Let's face it, Rex Ryan and his twin brother, Rob, are easy to poke fun at. They set themselves up for ridicule with their bombastic predictions and larger-than-life personalities. They're overweight, so their critics can take the low road in that department if so desired. The words "class" and "dignity" rarely find themselves in the same sentence with the Ryan brothers. And when they are wrong (which is often nowadays), they rarely back down from their previous pronouncements. They've become cartoon characters, with eye rolls now automatically employed with every utterance by the pair.

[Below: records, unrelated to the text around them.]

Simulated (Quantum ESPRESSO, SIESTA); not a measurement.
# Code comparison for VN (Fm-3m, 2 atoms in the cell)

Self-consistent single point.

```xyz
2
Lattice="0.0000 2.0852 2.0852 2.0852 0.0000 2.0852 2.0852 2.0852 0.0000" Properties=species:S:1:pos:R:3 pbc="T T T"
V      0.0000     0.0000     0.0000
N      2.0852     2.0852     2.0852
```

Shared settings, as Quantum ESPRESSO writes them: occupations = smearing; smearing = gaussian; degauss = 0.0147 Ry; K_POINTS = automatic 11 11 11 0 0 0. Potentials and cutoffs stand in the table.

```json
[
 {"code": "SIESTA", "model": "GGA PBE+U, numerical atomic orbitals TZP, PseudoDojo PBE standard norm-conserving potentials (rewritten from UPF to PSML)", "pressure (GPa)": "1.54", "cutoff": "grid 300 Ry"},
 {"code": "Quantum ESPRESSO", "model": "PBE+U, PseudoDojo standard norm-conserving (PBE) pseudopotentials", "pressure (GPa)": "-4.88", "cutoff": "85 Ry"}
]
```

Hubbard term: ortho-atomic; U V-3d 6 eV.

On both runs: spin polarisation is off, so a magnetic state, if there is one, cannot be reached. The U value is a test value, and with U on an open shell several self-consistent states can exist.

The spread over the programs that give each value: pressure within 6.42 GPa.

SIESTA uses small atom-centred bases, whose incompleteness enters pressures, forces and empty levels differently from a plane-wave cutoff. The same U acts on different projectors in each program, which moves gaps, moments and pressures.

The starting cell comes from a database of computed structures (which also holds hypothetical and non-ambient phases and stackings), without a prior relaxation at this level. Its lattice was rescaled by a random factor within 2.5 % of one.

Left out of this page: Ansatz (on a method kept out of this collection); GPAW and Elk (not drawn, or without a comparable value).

Leading up to the Dallas Cowboys-New York Giants game, Rob made this very Ryan-like statement on bringing his family to New York with him: "I want them to be there when we win the East." Well, we know how that turned out. In the two most important games of the season for both teams, his Cowboys gave up a total of 69 points to the Giants. Not the stuff of bragging and boasting. Rex has made one Super Bowl prediction after another in his three seasons as head coach of the New York Jets, and we also know how that has worked out. Neither will ever make a living as a soothsayer or fortune teller. But neither will ever stop trying, it seems.
The chorus that has been sung during Rex's tenure with the Jets has gone something like this: "He's a player's coach, whose team would run through a wall for him." He's been the winner of polls on which players want to play for which coach in the NFL. He builds his players up, infusing them with the same swagger that runs through his veins. Who wouldn't want to play for him? But now his team is out of control. The defense is pointing fingers at the offense. Some offensive players are blaming Mark Sanchez. There has been in-fighting all year long. Everyone in the tri-state area blames Brian Schottenheimer. And now the Santonio Holmes benching is the last snapshot we have of the 2011 Jets. Naming Holmes captain was a shaky proposition in the first place, and foisting leadership skills on someone who doesn't possess them completely backfired. And was Rex in control, front and center when his pet project blew up in his face? Here's his answer: "I looked out there and was wondering why he wasn't out there myself. I did not bench Santonio. Maybe you'll have to ask him."
Having villains in sports is always good. Of course I mean a fun sports villain, not a real Jerry Sandusky-like villain. Besides a hero to root for, we need that loathed counterpart to make the winning all that much sweeter. So both Ryans are filling a need. Defeating the Jets and Cowboys is twice as much fun (or three times when it comes to Dallas if you take Jerry Jones into account). And for Jet fans and Cowboy lovers, when their team wins, there's nothing wrong with being the bad guy who comes to town and stomps on their opponents' dreams, like the Jets did to the Patriots last year and Peyton Manning and the Colts. If a player or coach or general manager in professional sports doesn't have full confidence in himself, he'll get eaten alive. So believing in oneself is a must in their business. But it's always better to have a quiet confidence. And one doesn't have to look far to see exhibits A and B in Tom Coughlin and Eli Manning. Not everyone can be Joe Namath or Muhammad Ali, and if one's guarantees go bad, the harder the fall will be. And on Sunday, the Ryan twins fell with a pronounced thump.
When Rex Ryan signed on with the Jets, he brought the circus to town with him. At first, it was a fun, entertaining circus, but now that circus is a little bit scary, with the clowns frightening onlookers and the ring leader losing control of his charges. Rex and Rob were both humbled big time on Sunday (not to mention the previous Sunday as well). But do they even realize it? Probably not. Here's Rex after the devastating end to his season: "I believe we will win the Super Bowl. I will believe it for the next 15 years. So you can get all the articles out there. That's fine and dandy. For me, I'll find a way to make this team better. I will." And the beat goes on.